Aging is apparently my fault

As I get older, one person seems particularly upset about my aging progression.

No, it’s not my wife. She actually doesn’t seem much bothered by me aging as she is very much more concerned about looking youthful herself.

No, it’s not my kids. In fact, they would prefer for me to act and look older as they enter their early adulthood. They get annoyed if I fit into their clothes or am mistaken as an older brother. Not cool.

No, it’s not me. I’ve seen a lot worse cases of mid-life crisis than myself.

It’s my mother. She notices my every new wrinkle, my receding hairline and each new limp. She tells me that each new gray hair on me exaggerates her own gray hairs, and each new winkle exaggerates her own winkles. After all, I’m her son. How can I get old? It’s a reflection on her. Of course, she says all this with a sharp sense of humor, but the tinge of truth is unmistakable.

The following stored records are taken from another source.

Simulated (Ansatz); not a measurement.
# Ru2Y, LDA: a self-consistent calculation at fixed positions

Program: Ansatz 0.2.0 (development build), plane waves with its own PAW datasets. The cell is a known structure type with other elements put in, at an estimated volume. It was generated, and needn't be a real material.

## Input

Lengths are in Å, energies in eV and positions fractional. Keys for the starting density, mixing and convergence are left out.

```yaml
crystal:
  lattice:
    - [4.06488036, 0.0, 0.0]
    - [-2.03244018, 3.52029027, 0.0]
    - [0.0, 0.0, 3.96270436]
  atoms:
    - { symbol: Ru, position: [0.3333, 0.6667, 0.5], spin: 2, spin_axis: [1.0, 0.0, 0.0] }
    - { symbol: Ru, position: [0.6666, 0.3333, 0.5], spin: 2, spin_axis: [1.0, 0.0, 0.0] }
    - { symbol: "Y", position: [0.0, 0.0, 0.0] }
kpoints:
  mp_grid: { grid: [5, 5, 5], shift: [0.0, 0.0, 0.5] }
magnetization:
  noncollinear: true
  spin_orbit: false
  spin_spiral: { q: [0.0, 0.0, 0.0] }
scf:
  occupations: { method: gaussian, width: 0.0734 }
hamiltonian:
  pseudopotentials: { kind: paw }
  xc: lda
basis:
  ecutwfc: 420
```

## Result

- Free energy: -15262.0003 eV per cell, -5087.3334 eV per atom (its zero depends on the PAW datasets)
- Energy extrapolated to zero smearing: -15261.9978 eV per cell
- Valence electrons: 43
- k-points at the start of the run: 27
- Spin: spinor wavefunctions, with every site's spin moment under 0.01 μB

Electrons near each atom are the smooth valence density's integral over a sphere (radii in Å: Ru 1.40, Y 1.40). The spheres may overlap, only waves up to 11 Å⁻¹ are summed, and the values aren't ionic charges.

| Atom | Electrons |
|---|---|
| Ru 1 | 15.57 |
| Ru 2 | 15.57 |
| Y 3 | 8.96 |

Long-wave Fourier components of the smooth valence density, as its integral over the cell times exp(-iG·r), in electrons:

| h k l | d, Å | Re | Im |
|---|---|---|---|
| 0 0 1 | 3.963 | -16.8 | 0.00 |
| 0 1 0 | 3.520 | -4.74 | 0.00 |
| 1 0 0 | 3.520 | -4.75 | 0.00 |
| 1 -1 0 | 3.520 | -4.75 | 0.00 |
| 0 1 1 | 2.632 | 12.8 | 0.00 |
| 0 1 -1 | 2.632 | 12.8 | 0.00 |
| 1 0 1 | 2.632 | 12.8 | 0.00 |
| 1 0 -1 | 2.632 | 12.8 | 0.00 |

Then, she tells the story of how a few generations ago in Korea, when an elderly grandmother lived too long beyond the means of the family, her son was obligated to carry his mother piggyback deep into the forest to drop her off to die so the family could survive. Along the way from his back, she, knowing full well her pending fate, would break small branches on the trails so that her son wouldn’t get lost on his way back home. “That grandmother wouldn’t be much older than YOUR age now,” she concludes, breaking into a playful laugh. “See, how old does that make ME feel?” she asks accusingly.

Mothers! They can make you feel guilty about anything.